21 Januar 2021

False Dilemma

The President of Ukraine vs the Constitutional Court

On 29 December 2020, Volodymyr Zelenskiy, President of Ukraine, suspended the Constitutional Court’s Chairman Oleksandr Tupytskyi from office by Decree 607/2020. This step is part of his ongoing conflict with the Constitutional Court caused by Decision 13r-2020 of the Constitutional Court in late October 2020. Although the rule of law is being undermined in this conflict this is not due to the false dilemma between the rule of law and the fight against corruption as purported by the president.
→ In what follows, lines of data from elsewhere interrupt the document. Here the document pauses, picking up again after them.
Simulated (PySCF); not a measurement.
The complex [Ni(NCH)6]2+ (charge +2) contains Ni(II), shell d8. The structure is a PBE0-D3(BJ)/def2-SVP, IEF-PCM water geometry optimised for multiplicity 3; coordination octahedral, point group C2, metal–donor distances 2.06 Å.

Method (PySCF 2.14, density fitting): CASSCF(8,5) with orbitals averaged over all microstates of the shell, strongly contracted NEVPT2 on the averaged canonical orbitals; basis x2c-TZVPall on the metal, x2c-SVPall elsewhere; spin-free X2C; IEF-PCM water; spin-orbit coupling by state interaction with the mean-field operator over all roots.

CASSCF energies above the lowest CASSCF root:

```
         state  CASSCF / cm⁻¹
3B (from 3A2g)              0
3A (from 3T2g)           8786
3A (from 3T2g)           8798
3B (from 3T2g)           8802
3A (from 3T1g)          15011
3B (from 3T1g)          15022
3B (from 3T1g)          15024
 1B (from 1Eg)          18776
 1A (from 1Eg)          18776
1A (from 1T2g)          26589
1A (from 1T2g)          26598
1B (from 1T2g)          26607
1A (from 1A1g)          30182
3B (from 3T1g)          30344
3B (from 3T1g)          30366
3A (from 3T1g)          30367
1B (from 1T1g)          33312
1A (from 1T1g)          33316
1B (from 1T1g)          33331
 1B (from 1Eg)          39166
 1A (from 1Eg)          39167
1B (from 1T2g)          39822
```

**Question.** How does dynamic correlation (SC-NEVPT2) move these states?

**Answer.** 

The origins of the conflict

On 27 October 2020, the Constitutional Court of Ukraine invalidated a large part of the anti-corruption legislation in force: It deprived Ukraine’s anti-corruption bodies – the National Anti-Corruption Bureau (the NABU) which is in charge of criminal investigation of corruption offences, and the National Agency for the Corruption Prevention (the NACP) which performs a function of the verification (audit) of financial declarations of public officials, including judges – of their power. The Court challenged the constitutionality of the anti-corruption system in the context of judicial independence and concluded that the NACP’s (an executive body) prerogatives to gather, store, and publish asset declarations of all public servants without exception for judges gives the executive control over the judiciary and may be abused. In addition, the Court annulled Article 366-1 of the Criminal Code of Ukraine which provided for punishment of public servants (a fine, or community service, or up to two years imprisonment) if they knowingly include false information in their financial declarations or intentionally fail to submit such declarations. As a result, Decision 13-r/2020 paralysed Ukraine’s anti-corruption mechanism.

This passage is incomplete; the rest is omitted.